Closed smohanan20 closed 9 months ago
Can one of the admins check and authorise this run please: https://ci.kronosnet.org/job/fence-agents/job/fence-agents-pipeline/job/PR-558/1/input
Do you have a reproducer? We're having issues reproducing this in our env.
Steps that I’ve used to reproduce ISID issue
What do you use to create a 2nd session? We're unable to do it with targetcli.
The initial repro was with a storage vendor that exposes the target/lun. But I can reproduce with targetcli post reboots:
create iqn.2003-01.org.linux-iscsi.localhost.x8664:disk<0-1,5-6>
iscsiadm -m discover -t st -p <ip>
iscsiadm -m node -l
iscsiadm -m session -P 3 | grep 'SID\|Target:'
Target: iqn.2003-01.org.linux-iscsi.localhost.x8664:disk0 (non-flash) SID: 27 Target: iqn.2003-01.org.linux-iscsi.localhost.x8664:disk1 (non-flash) SID: 28 Target: iqn.2003-01.org.linux-iscsi.localhost.x8664:disk5 (non-flash) SID: 29 Target: iqn.2003-01.org.linux-iscsi.localhost.x8664:disk6 (non-flash) SID: 30
3. Create another new iscsi target - disk2 and establish same session. disk 2 gets SID 31
iscsiadm -m discovery -t st -p
Target: iqn.2003-01.org.linux-iscsi.localhost.x8664:disk0 (non-flash) SID: 27 Target: iqn.2003-01.org.linux-iscsi.localhost.x8664:disk1 (non-flash) SID: 28 Target: iqn.2003-01.org.linux-iscsi.localhost.x8664:disk5 (non-flash) SID: 29 Target: iqn.2003-01.org.linux-iscsi.localhost.x8664:disk6 (non-flash) SID: 30 Target: iqn.2003-01.org.linux-iscsi.localhost.x8664:disk2 (non-flash) SID: 31
5. I rebooted the client and listed down sessions
iscsiadm -m session -P 3 | grep 'SID|Target:'
Target: iqn.2003-01.org.linux-iscsi.localhost.x8664:disk6 (non-flash) SID: 10 Target: iqn.2003-01.org.linux-iscsi.localhost.x8664:disk2 (non-flash) SID: 11 ... Target: iqn.2003-01.org.linux-iscsi.localhost.x8664:sn.f703c1d91bd7 (non-flash) SID: 6 Target: iqn.2003-01.org.linux-iscsi.localhost.x8664:disk0 (non-flash) SID: 7 Target: iqn.2003-01.org.linux-iscsi.localhost.x8664:disk1 (non-flash) SID: 8 Target: iqn.2003-01.org.linux-iscsi.localhost.x8664:disk5 (non-flash) SID: 9
The SIDs were not consistent with the order pre-reboot. I can have registration with a SID before reboot and now post-reboot(or any disconnects for that matter) may get a new SID i.e., ISID would make the registration obsolete.
retest this please
@oalbrigt Did you have anything specific in mind for me to test?

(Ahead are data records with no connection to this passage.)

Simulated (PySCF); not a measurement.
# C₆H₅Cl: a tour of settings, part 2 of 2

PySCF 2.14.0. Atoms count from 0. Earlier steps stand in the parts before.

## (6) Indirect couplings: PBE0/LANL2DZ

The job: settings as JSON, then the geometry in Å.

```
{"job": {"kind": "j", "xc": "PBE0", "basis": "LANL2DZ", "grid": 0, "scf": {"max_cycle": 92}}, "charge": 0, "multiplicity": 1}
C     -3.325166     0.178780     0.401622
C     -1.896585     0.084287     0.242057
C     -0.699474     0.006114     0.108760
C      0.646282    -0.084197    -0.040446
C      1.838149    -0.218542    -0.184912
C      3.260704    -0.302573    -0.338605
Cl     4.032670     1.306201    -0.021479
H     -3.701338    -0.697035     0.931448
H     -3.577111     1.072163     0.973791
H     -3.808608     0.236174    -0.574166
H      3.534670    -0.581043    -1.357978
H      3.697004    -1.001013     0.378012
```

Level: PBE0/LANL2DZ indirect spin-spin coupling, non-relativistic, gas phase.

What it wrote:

No. That was for our CI to run it's tests.
Thanks.
Problem:
When a device is powered off (preempted), fence_scsi agent assumes that the client has a registration to the device and sends a preempt-and-abort request on the key held by the other device. This fails due to reservation conflict if the host registration has a conflicting ISID. (Another manifestation of problem https://github.com/ClusterLabs/fence-agents/pull/529)
Impact:
If the local host is unable to preempt any other hosts because a matching registration with local host is not found, then the local host won't be able to start the resources.
Proposed Fix:
To fix this, the agent needs to register with the host key before it tries a preempt request.